Indeed, one half-baked explanation of radical activity worked off the premise that warm weather made students frisky after long winters cooped up inside dormitories. That theory fell apart at Harvard at least when supporters of the Pan African Liberation Committee (PALC) picketed Massachusetts Hall for six dismally rainy April days last year.
What was really interesting about last Spring, though, was not the weather in relation to Harvard undergraduates. The curious fact was that there was any student activism at all. The previous 18 months had been noticeably quiet; it was hard to imagine what group, or which issue, could enlist sufficient support to mount a large protest. The controversy over the Counter Teach-In in 1971 had only just reached the boiling point; Richard Herrnstein's theory of I.Q. hardly seemed worth risking expulsion by the CRR, except to a few members of Progressive Labor and SDS.
PALC then emerged from the quiet, and Harvard bungled into its first encounter with shareholder responsibility. But while the Gulf proxy debate was largely unanticipated by the student population, it heated up rapidly. The first mill-in at University Hall was just about a year ago; the occupation of Mass Hall followed six weeks later.
This Spring may be different. There appear to be few underpinnings for largescale protest; nothing of the scale even of the Herrnstein controversy aroused the interest of the Left, or its remnants, last Fall.
Perhaps the national attention focused on the elections explains student indifference to local issues. Still, the Graduate Student Union, which came very close to striking over teaching fellows' salaries last Spring, has dwindled in number and strength. Sam Popkin went to jail over disclosure of sources in the Pentagon Papers case this Fall, and the news was received with distressed yawns. The CRR is old hat, and boring. More recently, the New American Movement has been pushing leaflets about "political" hirings and firings in three Harvard Departments; most leaflets have found their way unread to the trash basket. And the coaching ability of the varsity basketball coach seems unlikely to demand widespread attention.
This leaves the war and Afro-American Studies. Ironically, these were the issues which tore apart the University at the height of student activism in 1969. But the war is over, right? The outrage over bombing and mining and killing upon which activists could always count for support--as PALC did at Mass Hall last Spring--is ended for now. In the war's aftermath, some odd patterns emerge.
Last week, for example, a newspaper account noted the revitalization of Harvard's only fraternity ("It isn't 1955," a resurgent membership assures us. "No one is going to jump into an icy Charles without clothes on anymore"). The next day, a story reported that Hilary Putnam, the Faculty Old Faithful of the radical left, has severed his association with P.L. and will seek no further affiliation with radical groups. In retrospect, Putnam says, it was a mistake for P.L. and SDS to couple racism and academic freedom in the Herrnstein controversy.
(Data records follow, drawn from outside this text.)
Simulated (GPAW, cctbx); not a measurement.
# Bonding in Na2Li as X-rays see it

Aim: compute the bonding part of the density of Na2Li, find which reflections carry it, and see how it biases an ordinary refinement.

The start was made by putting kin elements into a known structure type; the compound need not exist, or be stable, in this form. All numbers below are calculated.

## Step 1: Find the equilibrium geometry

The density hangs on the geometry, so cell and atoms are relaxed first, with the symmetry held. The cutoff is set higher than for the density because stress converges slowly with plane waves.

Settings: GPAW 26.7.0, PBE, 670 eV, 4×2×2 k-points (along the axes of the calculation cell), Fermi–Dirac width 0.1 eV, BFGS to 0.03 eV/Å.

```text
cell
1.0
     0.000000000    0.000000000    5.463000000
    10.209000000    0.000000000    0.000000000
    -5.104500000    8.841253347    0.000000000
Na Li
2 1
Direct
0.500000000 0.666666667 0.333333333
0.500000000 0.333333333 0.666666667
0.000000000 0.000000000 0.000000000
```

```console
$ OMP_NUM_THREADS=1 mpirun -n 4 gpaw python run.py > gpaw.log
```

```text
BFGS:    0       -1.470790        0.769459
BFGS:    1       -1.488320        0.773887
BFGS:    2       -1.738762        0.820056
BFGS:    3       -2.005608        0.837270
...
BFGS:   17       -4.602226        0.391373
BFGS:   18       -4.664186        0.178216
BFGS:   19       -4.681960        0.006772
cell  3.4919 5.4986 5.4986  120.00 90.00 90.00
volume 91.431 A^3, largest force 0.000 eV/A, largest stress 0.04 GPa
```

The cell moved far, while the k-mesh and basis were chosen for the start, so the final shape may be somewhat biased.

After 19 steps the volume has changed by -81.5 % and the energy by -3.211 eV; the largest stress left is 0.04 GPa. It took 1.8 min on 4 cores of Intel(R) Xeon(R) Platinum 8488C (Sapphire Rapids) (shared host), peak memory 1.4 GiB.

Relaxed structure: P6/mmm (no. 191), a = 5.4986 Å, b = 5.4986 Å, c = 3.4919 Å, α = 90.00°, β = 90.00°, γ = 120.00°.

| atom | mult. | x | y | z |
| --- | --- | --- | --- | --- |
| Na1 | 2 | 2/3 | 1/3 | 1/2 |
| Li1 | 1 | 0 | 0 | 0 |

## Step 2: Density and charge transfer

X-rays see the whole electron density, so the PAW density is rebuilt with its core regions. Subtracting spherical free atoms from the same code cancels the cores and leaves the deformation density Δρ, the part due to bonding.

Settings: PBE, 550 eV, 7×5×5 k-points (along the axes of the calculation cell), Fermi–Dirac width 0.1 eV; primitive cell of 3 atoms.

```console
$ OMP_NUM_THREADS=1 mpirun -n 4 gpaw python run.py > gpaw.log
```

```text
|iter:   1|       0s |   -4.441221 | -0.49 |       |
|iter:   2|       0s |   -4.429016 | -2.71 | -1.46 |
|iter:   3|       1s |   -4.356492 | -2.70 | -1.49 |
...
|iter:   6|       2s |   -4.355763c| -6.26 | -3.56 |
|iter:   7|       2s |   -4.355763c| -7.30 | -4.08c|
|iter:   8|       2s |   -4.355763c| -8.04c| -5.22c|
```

Meanwhile, newspapers are dissecting the Left and the antiwar movement, posturing about its fate now that Vietnam is passe.
Locally, most of the posturing this Fall has concerned Afro-American Studies and the Faculty's Afro Review Committee. The topic is not passe; by any measure, Afro-American Studies is a pressing issue. The complexities of the Afro debate have consumed most of the Afro debate have consumed most of the energies of black activists at Harvard this year, and it is safe to say that with the demise of the organized antiwar movement, black activists are the only group remaining which can create immediate student impact.
This was true enough last Spring. It is more true now. PALC and Afro set the terms of student protest last year, and the antiwar movement--spurred by some coincidental Nixonian outrages--joined in. Since then, PALC's leaders have scattered and Harvard Afro has turned its attention to internal matters.
Because the debate over Afro American Studies has been internal, and academic in nature, it has not led to visible or large-scale support for particular positions. For the same reasons--and because so few people in the community fully understand the debate--Afro will probably remain an intense, but internal, matter.
The proxy controversy has taken on new dimensions as well. Mass Hall has diverted pressure to a Corporation subcommittee and a Faculty-student-alumni group called the Advisory Committee on Shareholder Responsiblity. The ACSR has met twice already, and it is currently pondering a list of 20 proxy resolutions--compiled by the Investor Responsibility Research Center--which will come up this Spring. Harvard owns stock in 13 of the companies involved.
Yet, stock holdings are not as attractive a target as a year ago. Gulf is not included in the 1973 proxies since last year's resolution failed to receive sufficient support to be repeated this year. Also, PALC regarded the Gulf proxy as a one-shot proposition and probably would not begin a proxy campaign against another company on the Harvard list such as Exxon. The lack of talk about Gulf since PALC's response to Steve Farber's Angola Report in October backs up this conclusion.
A year ago, student leaders were predicting a quiet Spring; some went so far as to say activism was an impossibility given the mood of students. Events proved them wrong. And while a similar reversal could occur this Spring, the diffusion of the war as an issue and the low-key approach to current Harvard controversies foretells the Spring which Faculty and administrators have been anticipating for so long: no strike, no teach-in or counter teach-in, no building occupation, perhaps even no need for the tiresome CRR.